THURTON AND ROBY'S ADVENTURE
The cause of this fracas wsa, that Roby had just made out a warrant to commit Leavitt to prison, for seditious language, and, on Gilman's interfering, had made another warrant and handed it to the marshal, for committing him likewise. Both men resisted, till a little son of Sherburne entered and whispered a few words to them, when they said they would go.
Accordingly, in custody of three men, they went quietly, till, arrived at Sherburne's house, they declared that they would go in there, and would not go to prison. At the same time, three or four persons, Sherburne himself among them, rushed out and rescued the prisoners. The same night, Gilman, accompanied by four men armed with clubs, returned to Henry Roby's house, and made several violent attempts to break down the door; but on Roby's threatening to shoot them, they went away.
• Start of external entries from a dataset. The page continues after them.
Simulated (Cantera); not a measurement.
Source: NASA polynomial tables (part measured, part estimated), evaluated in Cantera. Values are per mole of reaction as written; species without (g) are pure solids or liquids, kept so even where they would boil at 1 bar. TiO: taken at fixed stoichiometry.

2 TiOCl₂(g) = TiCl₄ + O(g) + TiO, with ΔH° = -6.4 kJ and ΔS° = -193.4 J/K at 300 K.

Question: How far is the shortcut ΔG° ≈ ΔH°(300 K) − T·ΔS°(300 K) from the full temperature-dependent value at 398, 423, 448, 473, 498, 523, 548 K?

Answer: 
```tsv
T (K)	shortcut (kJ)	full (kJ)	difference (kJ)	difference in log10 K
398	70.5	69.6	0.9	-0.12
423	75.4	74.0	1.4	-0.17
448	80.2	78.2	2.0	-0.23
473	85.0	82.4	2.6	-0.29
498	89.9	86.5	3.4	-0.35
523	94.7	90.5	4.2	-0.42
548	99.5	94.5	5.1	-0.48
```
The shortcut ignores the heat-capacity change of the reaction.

The provost-marshal, after losing his first prisoner, Sherburne, at Roby's house, went in search of him; and finding him at his own house, in company with twenty or thirty men, armed with clubs, attempted to re-arrest him, when he was attacked by Sherburne's companions, and roughly treated. According to his deposition afterwards, these persons, masked with handkerchiefs, beat and attempted to strangle him, tied his hands and legs, took away his sword and dragged him a quarter of a mile from the house by the rope that tied his hands. There the crowd seem to have left him; but two men then untied his legs and drove him forward another mile and a half, beating him with a cudgel. Then being worn out, he sank in the snow and cried "Murder!" in the hearing of several horsemen, inhabitants of Hampton; but none came to his rescue. This was about nine o'clock in the evening. Then, a stranger, coming from Hampton on horseback, was waylaid by two ruffians, who seized his horse, flung Thurton, bound hand and foot, across him, and so carried him about a quarter of a mile further. The poor victim, "being in extreme pain and near death," as he testified, prayed that he might ride the horse, and then be carried whither they would. This small boon was granted, and they carried him out of the province, to Salisbury.
The foregoing account of the disturbances in Exeter and Hampton, is gathered chiefly from the depositions of Thurton and Roby them-selves, and is probably altogether exaggerated.
In 1685, Cranfield, disappointed in his purposes, under censure of the home government, distracted by the attitude of the people, was, at his own request, relieved, and privately quitted the province; and Walter Barefoote, the deputy governor, assumed his office.